Wealthy property owners are fleeing high-tax states like New York, New Jersey, and Connecticut for the Sunshine State, which has no state income or estate tax
Wall Street Journal, by Beth DeCarbo
Taxprof Blog, by Paul Caron
There’s a way for rich homeowners to potentially shave tens of thousands of dollars from their tax bills. They can get that same savings the next year and the following years as well. They can cut their taxes even further after they die. What’s the secret?
Moving to Florida, a state with no income tax or estate tax.
Plenty of millionaires and billionaires have been happy to ditch high-tax states like New York, New Jersey, Connecticut and California. President Donald Trump and Carl Icahn both announced in the fall that they’ll be making Florida their primary residence, joining other high-profile executives like financiers Barry Sternlicht, Eddie Lampert and Paul Tudor Jones.

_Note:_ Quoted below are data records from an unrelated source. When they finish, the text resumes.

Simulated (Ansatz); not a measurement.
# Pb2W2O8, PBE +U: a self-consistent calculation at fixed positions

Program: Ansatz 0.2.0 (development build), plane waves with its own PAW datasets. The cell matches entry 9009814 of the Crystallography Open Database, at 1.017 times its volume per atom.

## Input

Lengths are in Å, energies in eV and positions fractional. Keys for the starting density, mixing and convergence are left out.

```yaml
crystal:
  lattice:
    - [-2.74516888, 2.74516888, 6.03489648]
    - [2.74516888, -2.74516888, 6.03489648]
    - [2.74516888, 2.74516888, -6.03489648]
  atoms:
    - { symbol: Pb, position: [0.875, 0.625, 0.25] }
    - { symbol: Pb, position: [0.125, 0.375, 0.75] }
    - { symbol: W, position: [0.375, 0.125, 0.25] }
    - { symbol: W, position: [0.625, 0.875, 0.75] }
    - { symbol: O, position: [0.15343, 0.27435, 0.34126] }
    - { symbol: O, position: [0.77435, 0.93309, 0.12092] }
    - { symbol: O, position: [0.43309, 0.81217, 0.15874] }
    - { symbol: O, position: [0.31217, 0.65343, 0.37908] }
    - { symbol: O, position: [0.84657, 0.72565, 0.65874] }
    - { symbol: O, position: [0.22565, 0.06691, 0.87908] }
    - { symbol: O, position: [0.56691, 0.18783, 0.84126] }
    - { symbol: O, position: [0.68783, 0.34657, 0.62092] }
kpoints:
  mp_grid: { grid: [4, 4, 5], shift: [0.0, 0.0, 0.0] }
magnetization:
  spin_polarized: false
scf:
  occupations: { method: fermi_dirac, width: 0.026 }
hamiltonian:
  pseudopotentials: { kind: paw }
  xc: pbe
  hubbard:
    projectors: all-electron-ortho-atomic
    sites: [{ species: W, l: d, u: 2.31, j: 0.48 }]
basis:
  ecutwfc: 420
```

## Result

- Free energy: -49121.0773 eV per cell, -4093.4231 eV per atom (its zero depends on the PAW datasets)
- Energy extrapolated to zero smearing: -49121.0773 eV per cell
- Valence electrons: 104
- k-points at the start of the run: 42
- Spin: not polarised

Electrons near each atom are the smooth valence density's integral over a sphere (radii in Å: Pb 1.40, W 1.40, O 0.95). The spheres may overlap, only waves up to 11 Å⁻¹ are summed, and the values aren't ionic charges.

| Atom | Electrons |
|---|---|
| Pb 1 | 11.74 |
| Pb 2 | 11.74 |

A New York couple filing jointly with $5 million in taxable income would save $394,931 in state income taxes by moving to Florida, according to Taryn Goldstein, head of Florida’s state and local tax practice for BDO USA, an accounting firm that provides tax services and financial advice. If they had moved from Boston, they’d save $252,500; from Greenwich, Conn., they’d knock $342,700 off their tax bill.
Escaping state income taxes is a big part of the reason, but the federal Tax Cuts and Jobs Act of 2017 also plays a role. The law limits deductions on state and local taxes as well as the mortgage-interest deduction on federal tax returns. Factor in Florida’s lower cost of living relative to high-tax states, and the decision to move gets even easier.